DUBAI (Reuters) – Iranian President Hassan Rouhani accused the United States of being a “bully” that wants to create insecurity in the Islamic Republic, a day after an attack on a military parade that killed 25 people, including 12 members of the country’s elite Revolutionary Guards.

Speaking before leaving Tehran to attend the U.N. General Assembly in New York, Rouhani accused U.S.-backed Gulf Arab states of providing financial and military support for anti-government ethnic Arab groups.

“The small puppet countries in the region are backed by America, and the United States is provoking them and giving them the necessary capabilities,” said Rouhani.

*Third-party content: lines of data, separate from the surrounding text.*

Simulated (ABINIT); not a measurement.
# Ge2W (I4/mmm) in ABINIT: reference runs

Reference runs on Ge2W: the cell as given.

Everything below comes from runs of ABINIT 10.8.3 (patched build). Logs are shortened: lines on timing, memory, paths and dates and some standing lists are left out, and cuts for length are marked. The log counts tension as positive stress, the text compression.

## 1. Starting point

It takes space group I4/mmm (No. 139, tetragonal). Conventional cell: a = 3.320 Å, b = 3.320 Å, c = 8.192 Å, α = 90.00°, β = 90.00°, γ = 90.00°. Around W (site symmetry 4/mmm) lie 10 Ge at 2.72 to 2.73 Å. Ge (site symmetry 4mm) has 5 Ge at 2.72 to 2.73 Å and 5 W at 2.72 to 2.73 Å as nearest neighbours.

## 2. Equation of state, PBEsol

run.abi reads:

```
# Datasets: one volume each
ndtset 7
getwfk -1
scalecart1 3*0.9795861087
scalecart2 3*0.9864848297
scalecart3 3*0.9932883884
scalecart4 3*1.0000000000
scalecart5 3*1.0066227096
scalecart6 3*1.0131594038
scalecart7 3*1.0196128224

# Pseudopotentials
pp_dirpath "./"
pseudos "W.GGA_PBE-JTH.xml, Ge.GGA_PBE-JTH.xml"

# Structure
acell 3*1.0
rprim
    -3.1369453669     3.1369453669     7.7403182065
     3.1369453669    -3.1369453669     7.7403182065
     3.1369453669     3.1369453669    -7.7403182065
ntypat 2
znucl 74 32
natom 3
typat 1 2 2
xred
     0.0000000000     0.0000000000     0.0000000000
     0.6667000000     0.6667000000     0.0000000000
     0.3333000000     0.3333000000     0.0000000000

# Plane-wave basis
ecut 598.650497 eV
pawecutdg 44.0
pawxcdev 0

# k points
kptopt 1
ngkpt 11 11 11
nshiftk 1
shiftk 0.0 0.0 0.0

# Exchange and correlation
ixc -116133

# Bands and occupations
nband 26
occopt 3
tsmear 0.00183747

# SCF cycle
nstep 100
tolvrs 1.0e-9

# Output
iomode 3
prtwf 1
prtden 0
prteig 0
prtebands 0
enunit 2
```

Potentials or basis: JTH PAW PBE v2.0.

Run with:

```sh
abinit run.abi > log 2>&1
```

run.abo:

The attack was one of the worst ever against the Guards – the most powerful military force in the country – and is bound to ratchet up tensions with Iran’s regional rival Saudi Arabia.

“Iran’s answer (to this attack) is forthcoming within the framework of law and our national interests,” said Rouhani, adding that the United States will regret its “aggressiveness”.

An Iranian ethnic Arab opposition movement called the Ahvaz National Resistance, which seeks a separate state in oil-rich Khuzestan province, claimed responsibility for the attack.

“The Persian Gulf states are providing monetary, military and political support for these groups,” said Rouhani.

Islamic State militants also claimed responsibility. Neither claim provided evidence. All four attackers were killed.

The assault, which wounded at least 70 people, targeted a viewing stand where Iranian officials had gathered in the city of Ahvaz to watch an annual event marking the start of the Islamic Republic’s 1980-88 war with Iraq, state television said.

“Hopefully we will overcome these sanctions with the least possible costs and make America regret its aggressiveness towards other countries, and particularly Iran,” said Rouhani.

The Islamic Revolutionary Guards Corp (IRGC) has been the sword and shield of Shi’ite clerical rule in Iran since its 1979 Islamic Revolution.

Hardliners such as the Republican Guards have gained standing at the expense of pragmatists in Iran’s multi-tiered leadership since President Donald Trump decided in May to pull the United States out of the 2015 international nuclear deal with Tehran and re-impose sanctions on the Islamic Republic.